Retirement Revealed

Retirement Revealed


How to Maximize FERS in 2024 (Federal Employee Retirement System)

September 18, 2024

Understanding the options available to civil servants entering retirement under FERS.


If you’re one of the 2 million people in the federal workforce, this post is designed to help you make the most of your retirement plan by understanding the Federal Employee Retirement System (FERS). As we head toward the end of the fiscal year, it’s a great time to revisit how FERS works and how you can maximize your benefits.


Breaking Down FERS: The Three Key Components

Before we dive into the details, let’s recap the basic structure of FERS. There are three main components that federal employees need to pay attention to:



  1. Pension: A defined benefit that provides income based on your years of service and salary.
  2. Thrift Savings Plan (TSP): A defined contribution plan, similar to a 401(k), where you can contribute pre-tax or post-tax (Roth) dollars.
  3. Social Security: Just like most employees, you’ll also receive Social Security benefits, so don’t forget to factor this into your retirement planning.
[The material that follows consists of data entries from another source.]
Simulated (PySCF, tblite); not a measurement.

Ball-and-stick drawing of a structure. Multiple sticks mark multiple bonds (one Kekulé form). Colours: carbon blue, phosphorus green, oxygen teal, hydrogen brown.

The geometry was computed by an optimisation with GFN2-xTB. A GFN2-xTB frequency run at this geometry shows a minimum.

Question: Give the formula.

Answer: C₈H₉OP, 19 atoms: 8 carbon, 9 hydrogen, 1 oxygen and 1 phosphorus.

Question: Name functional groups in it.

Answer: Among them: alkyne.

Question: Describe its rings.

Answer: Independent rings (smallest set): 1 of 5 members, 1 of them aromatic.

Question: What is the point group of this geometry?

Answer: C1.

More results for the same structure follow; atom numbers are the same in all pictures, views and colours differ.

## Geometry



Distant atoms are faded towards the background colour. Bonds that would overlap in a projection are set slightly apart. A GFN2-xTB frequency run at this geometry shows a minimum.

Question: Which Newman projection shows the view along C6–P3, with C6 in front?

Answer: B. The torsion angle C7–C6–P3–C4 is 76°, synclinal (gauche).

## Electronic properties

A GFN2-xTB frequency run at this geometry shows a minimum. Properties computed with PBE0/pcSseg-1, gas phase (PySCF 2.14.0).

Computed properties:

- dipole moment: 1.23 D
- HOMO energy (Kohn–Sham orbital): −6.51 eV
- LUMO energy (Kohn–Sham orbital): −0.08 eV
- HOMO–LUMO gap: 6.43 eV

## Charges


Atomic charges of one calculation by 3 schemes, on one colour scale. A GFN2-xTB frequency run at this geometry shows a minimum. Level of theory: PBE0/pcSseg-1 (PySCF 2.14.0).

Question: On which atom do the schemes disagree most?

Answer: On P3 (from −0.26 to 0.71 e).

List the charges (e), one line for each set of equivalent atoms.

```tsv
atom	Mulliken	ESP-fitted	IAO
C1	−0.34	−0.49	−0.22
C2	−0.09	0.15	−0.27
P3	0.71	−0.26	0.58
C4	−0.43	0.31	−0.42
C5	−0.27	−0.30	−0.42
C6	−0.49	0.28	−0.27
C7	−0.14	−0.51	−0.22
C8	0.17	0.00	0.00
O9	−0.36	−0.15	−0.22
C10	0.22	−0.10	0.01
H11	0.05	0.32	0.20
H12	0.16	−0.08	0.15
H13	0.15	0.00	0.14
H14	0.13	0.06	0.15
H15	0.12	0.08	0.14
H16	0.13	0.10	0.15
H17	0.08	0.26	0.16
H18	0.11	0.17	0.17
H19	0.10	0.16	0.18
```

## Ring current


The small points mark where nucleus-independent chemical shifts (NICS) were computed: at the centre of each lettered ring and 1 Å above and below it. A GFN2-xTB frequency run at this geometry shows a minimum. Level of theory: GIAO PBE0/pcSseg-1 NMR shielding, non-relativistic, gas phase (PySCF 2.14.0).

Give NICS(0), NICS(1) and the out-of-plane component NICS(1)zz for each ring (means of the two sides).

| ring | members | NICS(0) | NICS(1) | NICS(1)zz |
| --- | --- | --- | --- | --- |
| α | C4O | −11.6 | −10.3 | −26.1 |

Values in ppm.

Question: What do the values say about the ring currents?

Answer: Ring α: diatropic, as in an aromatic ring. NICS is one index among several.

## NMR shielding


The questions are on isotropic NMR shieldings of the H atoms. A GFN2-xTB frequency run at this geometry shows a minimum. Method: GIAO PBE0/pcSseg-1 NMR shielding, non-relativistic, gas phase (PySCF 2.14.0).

When thinking about retirement, it’s essential to plan not only for when to start your FERS pension but also when to tap into your TSP and file for Social Security. The coordination of these three components can make a big difference in your retirement income.


Maximizing Your FERS Benefits

Recently, I was asked by Money Geek how federal employees can maximize their retirement benefits. Two key strategies stand out:



  1. Maximize Your TSP Contributions: For 2024, you can contribute up to $23,000 to your TSP, with an additional $7,500 if you’re over 50 (catch-up contribution). The TSP is one of the most cost-effective retirement savings plans out there due to its low fees, so take full advantage of it!
  2. Know Your Full Retirement Age: Surprisingly, many people I talk to aren’t sure of their full retirement age (FRA) under FERS. Knowing this is crucial because it affects when you can receive your maximum pension benefit. For instance, retiring before age 62 or with fewer than 20 years of service could significantly reduce your pension payout.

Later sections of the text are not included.